Don’t expect things to be perfect. When you and your stepchild’s parent signed a marriage certificate, it didn’t flip a magical switch that would create a lovely family dynamic in your home. Sure, it would be nice if that were the case, it simply isn’t. Expect some rough patches and wait for the love to develop over time. Don’t expect (the step-kids) to love — or even like — you. They must treat you as kindly and respectfully as they would any other acquaintance or friend of the family. You are going to be around for the rest of their lives, so they have plenty of time to get to know you. You could grow on them.
Feeling jealous when your spouse and his/her children want some one-on-one time. It is important for your spouse and the kids to know they can still have “alone” time without you and that you are okay with that. Many children whose parents are in new relationships feel insecure and might think their parent loves their new spouse more than they love them. It is important for the kids to have a close bond with both parents. It could become a significant family problem if you, as the step parent, have a problem because of that.

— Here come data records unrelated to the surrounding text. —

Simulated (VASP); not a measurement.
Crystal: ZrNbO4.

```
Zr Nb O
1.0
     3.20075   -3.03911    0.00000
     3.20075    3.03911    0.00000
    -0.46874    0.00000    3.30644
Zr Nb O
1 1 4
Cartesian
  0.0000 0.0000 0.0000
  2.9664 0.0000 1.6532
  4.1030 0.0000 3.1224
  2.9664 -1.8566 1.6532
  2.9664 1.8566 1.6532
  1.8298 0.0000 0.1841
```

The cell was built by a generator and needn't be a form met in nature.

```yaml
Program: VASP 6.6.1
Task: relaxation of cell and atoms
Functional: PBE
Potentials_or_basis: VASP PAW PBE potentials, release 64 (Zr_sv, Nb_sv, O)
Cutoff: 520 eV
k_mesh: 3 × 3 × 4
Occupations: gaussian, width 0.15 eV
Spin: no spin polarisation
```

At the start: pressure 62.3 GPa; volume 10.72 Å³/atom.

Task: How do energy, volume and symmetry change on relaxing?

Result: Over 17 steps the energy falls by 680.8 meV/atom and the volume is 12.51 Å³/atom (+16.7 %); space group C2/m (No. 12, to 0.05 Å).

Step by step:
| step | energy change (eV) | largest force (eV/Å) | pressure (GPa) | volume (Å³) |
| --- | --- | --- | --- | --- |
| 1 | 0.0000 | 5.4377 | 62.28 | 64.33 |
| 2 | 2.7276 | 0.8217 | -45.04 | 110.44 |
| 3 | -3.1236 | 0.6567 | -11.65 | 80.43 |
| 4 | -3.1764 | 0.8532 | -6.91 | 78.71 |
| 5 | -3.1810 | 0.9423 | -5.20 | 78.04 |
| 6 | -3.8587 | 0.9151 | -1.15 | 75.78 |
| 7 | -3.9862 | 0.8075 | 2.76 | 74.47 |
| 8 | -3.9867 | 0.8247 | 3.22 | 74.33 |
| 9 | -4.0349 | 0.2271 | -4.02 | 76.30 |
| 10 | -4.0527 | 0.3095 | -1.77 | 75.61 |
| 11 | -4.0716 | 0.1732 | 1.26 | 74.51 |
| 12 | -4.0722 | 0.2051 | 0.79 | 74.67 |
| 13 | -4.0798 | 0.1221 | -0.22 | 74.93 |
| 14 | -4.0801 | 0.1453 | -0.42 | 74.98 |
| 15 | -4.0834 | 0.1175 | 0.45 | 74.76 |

Every family member should know and understand their role and work to give and take on an equal basis.
Should you currently have discord and contention in your family, you might think it’s too late to rectify the situation. However, by taking positive steps to make changes as a whole family, you can start to rebuild your trust and respect.
One parent alone can’t make these changes by themselves. Open communication is critical so the entire family can understand what the current problems are and how to fix them. You may meet some resistance, focusing on peace and harmony in the home should motivate even the most stubborn child. Once your family members get a taste of the happiness and security that a loving family brings to them, they won’t want to live any other way!
It’s never too late to start building a happy family.